A wristband that connects wirelessly to a phone and tracks the wearer’s health
posted on
Nov 03, 2011 05:59AM
By Brad Stone
Jawbone’s History Charles Eshelman/Getty Images; Jawbone (4)
Hosain Rahman met Steve Jobs in 2004; it did not go well. Rahman’s five-year-old startup, Aliph, was about to begin selling headsets for mobile phones, and one of his investors had arranged for him to show Jobs his first creation, a stylish earpiece connected to a phone with a thick cord. Jobs hated it. In an hour-long session in Apple’s (AAPL) offices, Jobs intuitively exposed every shortcut the company had taken. “It was a shellacking,” Rahman says. “It was one of the most painful and formative experiences of my life.”
Rahman believes that conversation was a turning point for the company now known as Jawbone. After that meeting, the San Francisco-based company began work on an updated device and has now sold 10 million Bluetooth earpieces, making it one of the largest makers of peripheral headsets in the world. Jawbone also has begun positioning itself in a very Apple-like way, as a maker of consumer products that combine intricately designed hardware and easy-to-use software. Last year, Jawbone introduced a well-regarded wireless speaker, called the Jambox. And on Nov. 6 it will begin selling UP, a sensor-laden wristband that connects wirelessly to a mobile phone and tracks elements of the wearer’s health, such as sleep patterns and physical activity. “We think we can create an incredibly valuable series of wearable computers and specialized devices,” says Ben Horowitz, a Jawbone board member and partner at Andreessen Horowitz, one of the venture capital firms that plugged $120 million into the company in 2010.

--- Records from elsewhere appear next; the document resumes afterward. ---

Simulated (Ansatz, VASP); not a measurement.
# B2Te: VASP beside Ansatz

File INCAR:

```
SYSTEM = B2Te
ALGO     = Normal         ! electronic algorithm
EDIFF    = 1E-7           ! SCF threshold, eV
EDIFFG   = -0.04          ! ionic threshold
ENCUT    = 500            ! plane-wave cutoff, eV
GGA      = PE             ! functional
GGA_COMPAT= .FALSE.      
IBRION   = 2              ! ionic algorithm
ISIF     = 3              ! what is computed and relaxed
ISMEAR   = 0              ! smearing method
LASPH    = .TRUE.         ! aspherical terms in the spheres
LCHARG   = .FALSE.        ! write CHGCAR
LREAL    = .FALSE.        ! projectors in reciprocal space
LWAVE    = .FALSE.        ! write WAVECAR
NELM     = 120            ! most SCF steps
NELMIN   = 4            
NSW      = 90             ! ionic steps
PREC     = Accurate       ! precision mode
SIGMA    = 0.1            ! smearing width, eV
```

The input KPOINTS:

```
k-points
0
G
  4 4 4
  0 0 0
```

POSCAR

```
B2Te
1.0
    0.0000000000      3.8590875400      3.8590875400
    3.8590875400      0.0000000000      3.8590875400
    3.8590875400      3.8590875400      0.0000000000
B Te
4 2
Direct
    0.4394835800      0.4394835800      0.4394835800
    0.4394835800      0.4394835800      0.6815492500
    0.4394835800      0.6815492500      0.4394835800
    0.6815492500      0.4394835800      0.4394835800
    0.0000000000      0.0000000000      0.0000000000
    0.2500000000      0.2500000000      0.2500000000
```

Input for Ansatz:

The history of Jawbone stretches back more than a decade. Rahman and co-founder Alexander Asseily were friends at Stanford University and incorporated the company in 1998. They focused at first on developing technology to cut out background noise on phone calls, which they thought could ultimately make speech recognition more accurate. In the early years, when technology funding was sparse, they kept the company running by customizing their noise-suppression technologies for Darpa, the Defense Dept.’s research and development arm, before ultimately deciding to enter the market with the wired headset Jobs hated in late 2004.
The headset won a variety of design awards but didn’t sell well. Jawbone then recruited famed industrial designer Yves Béhar, known for his work with clients such as Herman Miller (MLHR), One Laptop per Child, and Prada to serve in-house as chief creative officer. (He now spends about half his time designing hardware for the company.) The company started selling its flagship product—a slick, metallic-looking, and eminently losable Bluetooth earpiece—in 2007. Jawbone earpieces alert users to upcoming calendar appointments and can trigger a phone to dial numbers associated with those events. Jawbone also struck a partnership with Apple. Its products are sold in Apple’s stores, and its headsets were the first to integrate with the iPhone’s iOS operating system; the screen of an iPhone connected to a Jawbone headset, for example, has a second battery indicator showing how much juice is left in the headset.
The Jambox, which went on sale last fall for $200, is now the top-selling digital speaker in the country, according to the company. It’s light and rectangular, connects to any mobile phone or PC, and produces crisp sound, considering its size. Horowitz says Jawbone is working on a new speaker, Big Jambox, which the company declines to discuss.
And now there’s UP. “The big idea here is to help make people consumers of their own health,” Rahman says. “We probably know less about our bodies than we do about our phones.” UP is supposed to change that. The pliable rubber-coated wristband is meant to be worn nonstop for 10 days at a time, even in bed and in the shower. An accelerometer inside tracks data like the number of steps a person takes in a day and the number of calories he or she has burned. The device also monitors sleep patterns and can be programmed as an alarm that wakes the wearer, within a preset time range, at the ideal moment in their sleep cycle. The accompanying iPhone application lets users share their UP data with friends, create personal challenges, and record and track each meal they eat.
Rahman envisions insurers, schools, and companies buying them to help keep clients, students, and employees healthy. Consumers will get a chance to try it out this month when UP goes on sale for $100 in Best Buy (BBY), Target (TGT), and Apple stores. “We are not science experts or experts in your health,” Rahman says. “We are just doing what Silicon Valley does best, which is giving people the tools to experience things in new ways.”